1030 Massachusetts Ave
Cambridge, MA 02138

Last semester at an event, Elizabeth and I met Jen, who runs the crazy successful Boston food blog, Tiny Urban Kitchen, and her husband, Bryan! After talking for a little bit, we found out that Jen and Bryan both went to MIT as undergraduates in the classes of ’98 and ’99, respectively. We swapped a few MIT stories, and decided to meet up for dinner again at the new Cambridge restaurant, Waypoint, opened by Chef Michael Scelfo of Alden & Harlow.

First, I just have to share this picture of my brass rat (for the Class of 2017) next to Bryan’s brass rat (from the Class of 1999)! Brass rats are given to MIT students at the end of their sophomore years, and it’s fun to find alums who still wear theirs around.

First, the appetizers. We started with the House Made Breads, which came with smoked seaweed butter, and a walnut and anchovy dip. The seaweed flavor wasn’t very apparent in the butter, but the anchovies were a nice twist to the dip.
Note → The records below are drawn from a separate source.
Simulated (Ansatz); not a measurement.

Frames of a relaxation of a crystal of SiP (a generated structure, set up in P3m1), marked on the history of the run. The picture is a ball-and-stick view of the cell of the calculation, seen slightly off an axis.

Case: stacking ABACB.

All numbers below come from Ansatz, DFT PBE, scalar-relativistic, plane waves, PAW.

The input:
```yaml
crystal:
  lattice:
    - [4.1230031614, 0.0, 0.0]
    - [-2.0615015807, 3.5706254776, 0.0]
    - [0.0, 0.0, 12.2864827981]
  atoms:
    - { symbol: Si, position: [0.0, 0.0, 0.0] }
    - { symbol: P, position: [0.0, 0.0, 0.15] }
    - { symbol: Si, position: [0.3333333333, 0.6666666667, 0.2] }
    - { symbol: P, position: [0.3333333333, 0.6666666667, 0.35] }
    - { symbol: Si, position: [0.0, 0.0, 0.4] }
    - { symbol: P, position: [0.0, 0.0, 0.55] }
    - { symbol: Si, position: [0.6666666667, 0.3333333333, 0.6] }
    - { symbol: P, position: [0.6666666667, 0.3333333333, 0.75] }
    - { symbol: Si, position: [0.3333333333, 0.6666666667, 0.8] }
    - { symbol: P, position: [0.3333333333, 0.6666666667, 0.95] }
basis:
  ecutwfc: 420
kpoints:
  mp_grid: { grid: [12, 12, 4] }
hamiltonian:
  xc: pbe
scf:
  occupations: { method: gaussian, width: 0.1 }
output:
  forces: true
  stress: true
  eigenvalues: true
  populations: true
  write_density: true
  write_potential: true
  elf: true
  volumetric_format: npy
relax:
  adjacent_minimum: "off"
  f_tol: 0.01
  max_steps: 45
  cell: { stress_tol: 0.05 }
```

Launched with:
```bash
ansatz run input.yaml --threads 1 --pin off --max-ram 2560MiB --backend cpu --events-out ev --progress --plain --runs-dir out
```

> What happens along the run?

I’d recommend the Tallow Fried Peanuts (below) over the bread appetizer, however. This little bowl of peanuts was actually one of my favorites from the entire night, and it came with anchovies, pickled fish peppers, and herbs — it had this addicting combination of super crunchy peanuts and equally crunchy savory toppings.

Onto the plates! The plates were slightly larger and more expensive than the appetizers, ranging from $14 – $22.

Above, we have the Root Vegetable Nicoise, which came with raw bluefin tuna, pomegranate, olives, and anchovies (I guess we really gravitated towards dishes with anchovies…). I loved the combination of flavors, and the bites of pomegranate for its surprise crunch and tangy burst.

Below, we have the King Crab that was served over black rice and dressed with brown butter aioli and chili garlic oil. There wasn’t very much crab in the dish, but the little bite of crab I did try was phenomenally tender and worked well with the crunchy rice.

Below, we have the Wood Roasted Char Belly that was served with crispy and creamy ceci beans, grilled grapes, and lemon. This was another hit at the table with its unique combination of flavors and perfectly tender char.

Now onto the pizza and pastas, which were nowhere close to the quality of the plates and appetizers. Below we have The Swisher Sweet pizza that came topped with duck tongue, bosc pear, and peperoncino oil. It sounded incredible, but it really just turned out to be a greasy combination of mild flavors.

Above is the Uni Bucatini, which came with smoked egg yolk, pecorino, bottarga, and two clumps of uni. I was looking forward to a creamy carbonara-type pasta dish, but this was also too greasy to properly enjoy — the creaminess of the uni and yolk became completely hidden.

Below is the Emer Casarecci, a uniquely flavored pasta dish with fermented parsnip, brown butter, hazelnuts, yeast, and maitakes. I enjoyed this dish much more than the other pizza and pasta dishes, especially with the fun bites of hazelnuts. But it still paled in comparison to the appetizers and plates that we had earlier in our meal.

Lastly, we tried all three desserts on the menu. In order of appearance, they were the Chocolate Sourdough Cake, Cinnamon Sugar Donuts, and Hearth-Baked Pear Crostada. We were all fans of the crostada, which I especially enjoyed because of its not-too-sweet flavor that accompanied the warm crust + cool ice cream combination.

Overall, Waypoint has a strong selection of plates and appetizers (like I keep saying), and I’d love to go back to try more of those from their menu. Elizabeth agreed, commenting, “I would definitely go back but would skip the starch-based pastas and pizzas for more small plates.”